PAL receiver consists of five sections as shown in the below figure.
• It is similar to the super-heterodyne section in a monochrome receiver except that the inter-carrier frequency signal is taken out (for sound section) from the last IF stage instead of from the output of the detector or video pre-amplifier.
• The reason for this is to save the picture from the beat signal produced by mixing chroma signal (3.58MHz) with inter-carrier frequency (4.5MHz).
• Beat of the two signals would be 920 kHz in NTSC system which falls within the video bandwidth and would cause interference known as sound in picture.
• Video detector recovers CCVS signal. Luminance signal (Y) is amplified and is delayed by a delay line so that it reaches the adder simultaneously with the chroma signal.
• Chroma signal propagated slowly in the colour decoder circuit due to lower bandwidth and hence Y signal has to be delayed.
• CCVS signal is available at the video detector’s output. It goes to the video pre-amplifier which amplifies the CCVS signal.
• The effective bandwidth of Y signal for colour receiver is about 3.13MHz (1.3MHz lower than 4.43MHz).
• Y signal is separated from C signal either by using a comb filter or preferably by a simple bandpass filter to pass a bandwidth of 3.13MHz.
• Y signal goes to the video power amplifier and C goes to the colour decoder. There are two types of colour decoders: Simple PAL and Delay line PAL.
Simple PAL (S-PAL) colour decoder:
Block diagram of S-PAL colour decoder is shown in the figure below:
• Chroma signal (C) is extracted from CCVS signal with the help of bandpass filters and amplifiers in stages, BPA-I and BPA-II.
• Chroma signal is duly amplified by bandpass filters and is fed to two detectors (BM-I and BM-II) of the balanced modulator type.
• The subcarrier generator generates 4.43MHz signal which is correctly synchronized to the one used in the transmitter with the help of colour burst (CB) signal and automatic frequency and phase control circuit (AFPC).

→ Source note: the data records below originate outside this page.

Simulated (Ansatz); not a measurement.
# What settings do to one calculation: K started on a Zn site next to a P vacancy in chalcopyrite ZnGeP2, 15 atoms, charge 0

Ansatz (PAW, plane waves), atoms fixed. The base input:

• The CB signal is separated out from the CCVS signal by a CB separator stage which uses a class C amplifier.
• The subcarrier signal also is fed to two balanced modulators (BM-I and BM-II). To BM-I, it goes with zero phase but to BM-II its phase changes by 90 degree for out line and -90 degree for the next line with the help of an automatic electronic switch controlled by pulses produced by a bi-stable multi-vibrator.
• The detection is synchronous or coherent. Hence BM-I detector detects U signal as phase of U as well of the subcarrier is zero. It does not detect V signal because V signal’s phase is 90 degree.
• V signal is detected by BM-II detector because the phase of V as well as of the subcarrier is 90 degree. Thus BM-I detector gives U and BM-II detector gives V at their respective outputs.
• These signals are de-weighted to the original colour difference signals (B-Y) and (R-Y) by using amplifiers. The third colour difference signal G-Y is obtained by the respective matrix using the following relation:
0.59 (G-Y) + 0.3 (R-Y) + 0.11 (B-Y) = 0
• The three colour difference signals are fed to the adders along with Y signal from the delay line of video section. Addition of Y to colour difference signals gives R, G and B signals.
The problem of cross-interference between U and V signals in the coherent detector’s output is solved by using a delay circuit before the BM detectors as shown in the circuit given in the figure below. This circuit is called D-PAL decoder circuit and is used in all modern PAL receivers. D stands for delay line used to delay the signal by 64µs.
• Deflection circuits for colour receiver are similar to that in a monochrome system except that additional currents for removing pincushion effect are made available for the deflection yoke.
• Colour picture tube required for this section is totally different from the monochrome picture tube.
• The three signals duly amplified are fed to the input of the three electron guns of the colour picture tube.
• The three beams coming out of the electron guns get intensity modulated by the three colour signals and glow the three phosphor dots (in delta picture tube) or three stripes (in PIL picture tube).
• The eye preforms additive mixing of the three colours and therefore sees the original colour of the picture which has been transmitted.